Sunday, June 20, 2010

That's The Way It Goes

The man who sat at a telegraph machine fanning himself in a hot, stuffy room overlooking a baseball field in New York in 1887 illustrates how popular baseball was at the time and how far businesses were willing to go to capitalize on its popularity. Telegraph operators relayed scores by inning to newspapers and pool rooms across the country where fans would hungrily lap up the information about their home team (or the team on which they had placed a bet). The competition between telegraph companies, Baltimore and Ohio and Western Union, was fierce. Clubs signed a contract with one company, giving them the sole rights to wire the information about games from their field for the season. The demand for baseball was so high, however, that sometimes the company that lost the contract still found a creative way to follow the game and wire scores to paying customers.
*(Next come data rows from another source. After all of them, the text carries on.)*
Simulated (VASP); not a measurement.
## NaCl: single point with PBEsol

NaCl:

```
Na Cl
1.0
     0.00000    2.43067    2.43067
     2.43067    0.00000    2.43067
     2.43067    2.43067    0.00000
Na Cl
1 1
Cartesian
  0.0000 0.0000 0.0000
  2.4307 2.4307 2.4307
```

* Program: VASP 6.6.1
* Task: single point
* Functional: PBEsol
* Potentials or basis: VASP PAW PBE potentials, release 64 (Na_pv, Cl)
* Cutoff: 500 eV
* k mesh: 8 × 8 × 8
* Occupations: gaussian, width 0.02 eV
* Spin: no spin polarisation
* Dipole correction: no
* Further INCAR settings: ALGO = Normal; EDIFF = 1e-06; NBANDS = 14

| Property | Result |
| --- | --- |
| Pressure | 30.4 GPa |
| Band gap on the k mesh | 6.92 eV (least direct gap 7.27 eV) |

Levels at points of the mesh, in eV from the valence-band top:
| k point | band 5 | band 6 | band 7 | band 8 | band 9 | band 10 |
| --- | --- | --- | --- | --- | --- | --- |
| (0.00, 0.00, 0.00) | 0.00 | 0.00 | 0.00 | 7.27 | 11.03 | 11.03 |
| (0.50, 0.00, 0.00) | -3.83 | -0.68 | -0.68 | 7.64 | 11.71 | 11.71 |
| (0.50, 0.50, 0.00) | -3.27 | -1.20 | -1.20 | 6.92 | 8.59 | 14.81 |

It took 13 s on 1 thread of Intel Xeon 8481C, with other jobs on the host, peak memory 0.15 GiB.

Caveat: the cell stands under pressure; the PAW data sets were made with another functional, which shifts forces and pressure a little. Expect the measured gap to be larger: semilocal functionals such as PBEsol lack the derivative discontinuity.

A July 1887 New York Times article tells of a Baltimore and Ohio telegraph operator working outside a ballpark that was under contract with Western Union. The operator did not let that stop him from wiring scores. He had rented a room in the spring which overlooked the field for $5 a month and had telegraph wires run to the room. It must have seemed like the perfect plan, that is until the buds appeared on the giant willow tree that stood between the room and the field. The tree that, according to the operator, "has the heaviest foliage I ever saw on any tree" blocked home plate and the infield. Fortunately he could still "obtain a fair view of the outfield."

The operator did not let this obstacle keep from reporting the score, inning by inning. Instead of relying on sight, he used sound, just as one receives information on a telegraph. After each play he waited to hear the reaction of the crowd to determine what happened on the field. He learned to interpret the silence, cheers, groans and gasps nearly perfectly. He reported, "That's the way it goes and I haven't been deceived by these signs three times this season. When the game is concluded I telegraph the total runs, base hits and errors, and unscrewing my machine, make tracks for home and make my dinner."

I love the juxtaposition of intelligence and stupidity in this story because, well, I guess I can relate to it. I have my "blonde" moments. There's something very human about a guy who took a gutsy and creative action of renting the room, rigging the machine and was then fooled by his own short-sightedness of not thinking about the tree that would obviously get leaves in the summer. I love that he didn't let his error stop him, he still persisted. He used his other senses and knowledge of the game to get the information he needed. I often say I may not be (insert various adjectives), but I'm resourceful. That's this guy! Finally, I love that at the end of the day he didn't beat himself up about what may have gone wrong. Sometimes I take myself and my actions way too seriously and I just need to relax, say "that's the way it goes" make tracks for home and make my dinner. Can you relate to the operator too or am I the only one that sometimes overlooks simple things, like trees getting leaves?

Sunday, June 13, 2010

The Red Dye Faded From The Stockings

"As integral to the game as are the red stitches that keep a baseball from unraveling" is how author Stephen D. Guschov describes the Cincinnati Red Stockings' legacy. In 1869 the Cincinnati Baseball Club employed Harry Wright, his brother George and eight other players to form the first official professional baseball team. Prior to this team, clubs often split the gate receipts with players or paid top performers a salary off the record. The Cincinnati Red Stockings were the first team to announce that all of its players were receiving a salary with the highest ($1,400) going to George Wright. The team of professionals completed 57 games during the 1869 season without a single loss. Despite their success on the field, the team was not financially successful and when the winning streak was broken in their second season fans and investors began to withdraw their support. After two seasons and less than ten losses (cumulative!) the Cincinnati ball club decided to abandon their decision and moved forward with a team consisting solely of amateur players.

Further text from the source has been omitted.